Mark Kitto and family; Photo: Eric Leleu
Death and taxes. You know how the saying goes. I’d like to add a third certainty: you’ll never become Chinese, no matter how hard you try, or want to, or think you ought to. I wanted to be Chinese, once. I don’t mean I wanted to wear a silk jacket and cotton slippers, or a Mao suit and cap and dye my hair black and proclaim that blowing your nose in a handkerchief is disgusting. I wanted China to be the place where I made a career and lived my life. For the past 16 years it has been precisely that. But now I will be leaving.
I won’t be rushing back either. I have fallen out of love, woken from my China Dream. “But China is an economic miracle: record number of people lifted out of poverty in record time… year on year ten per cent growth… exports… imports… infrastructure… investment…saved the world during the 2008 financial crisis…” The superlatives roll on. We all know them, roughly.
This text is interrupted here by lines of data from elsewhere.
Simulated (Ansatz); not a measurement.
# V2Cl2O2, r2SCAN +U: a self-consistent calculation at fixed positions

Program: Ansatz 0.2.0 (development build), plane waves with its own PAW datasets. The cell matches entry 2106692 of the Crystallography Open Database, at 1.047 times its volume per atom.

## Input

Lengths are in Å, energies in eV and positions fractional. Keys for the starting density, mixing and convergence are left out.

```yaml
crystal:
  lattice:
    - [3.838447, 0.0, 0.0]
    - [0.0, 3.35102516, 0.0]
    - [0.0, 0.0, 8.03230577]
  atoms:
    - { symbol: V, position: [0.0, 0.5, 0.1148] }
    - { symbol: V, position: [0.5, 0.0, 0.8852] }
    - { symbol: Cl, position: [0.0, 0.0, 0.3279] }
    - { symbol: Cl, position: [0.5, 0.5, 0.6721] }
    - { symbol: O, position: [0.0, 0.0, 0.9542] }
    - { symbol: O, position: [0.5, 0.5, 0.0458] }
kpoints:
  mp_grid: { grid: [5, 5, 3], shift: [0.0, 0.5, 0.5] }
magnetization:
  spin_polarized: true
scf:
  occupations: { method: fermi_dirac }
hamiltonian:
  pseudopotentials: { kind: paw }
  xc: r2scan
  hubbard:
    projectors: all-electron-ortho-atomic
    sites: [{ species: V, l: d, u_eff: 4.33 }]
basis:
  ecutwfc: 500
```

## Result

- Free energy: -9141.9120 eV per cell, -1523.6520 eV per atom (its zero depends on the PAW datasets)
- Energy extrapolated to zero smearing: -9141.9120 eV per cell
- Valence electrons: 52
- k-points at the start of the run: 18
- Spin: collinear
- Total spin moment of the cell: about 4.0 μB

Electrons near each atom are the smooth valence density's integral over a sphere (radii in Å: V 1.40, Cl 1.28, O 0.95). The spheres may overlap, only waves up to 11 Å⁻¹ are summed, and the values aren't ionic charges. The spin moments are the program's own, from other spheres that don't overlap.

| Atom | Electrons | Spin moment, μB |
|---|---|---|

Don’t you think, with all the growth and infrastructure, the material wealth, let alone saving the world like some kind of financial whizz James Bond, that China would be a happier and healthier country? At least better than the country emerging from decades of stultifying state control that I met and fell in love with in 1986 when I first came here as a student? I don’t think it is.
When I arrived in Beijing for the second year of my Chinese degree course, from London University’s School of Oriental and African Studies (SOAS), China was communist. Compared to the west, it was backward. There were few cars on the streets, thousands of bicycles, scant streetlights, and countless donkey carts that moved at the ideal speed for students to clamber on board for a ride back to our dormitories. My “responsible teacher” (a cross between a housemistress and a parole officer) was a fearsome former Red Guard nicknamed Dragon Hou. The basic necessities of daily life: food, drink, clothes and a bicycle, cost peanuts. We lived like kings—or we would have if there had been anything regal to spend our money on. But there wasn’t. One shop, the downtown Friendship Store, sold coffee in tins.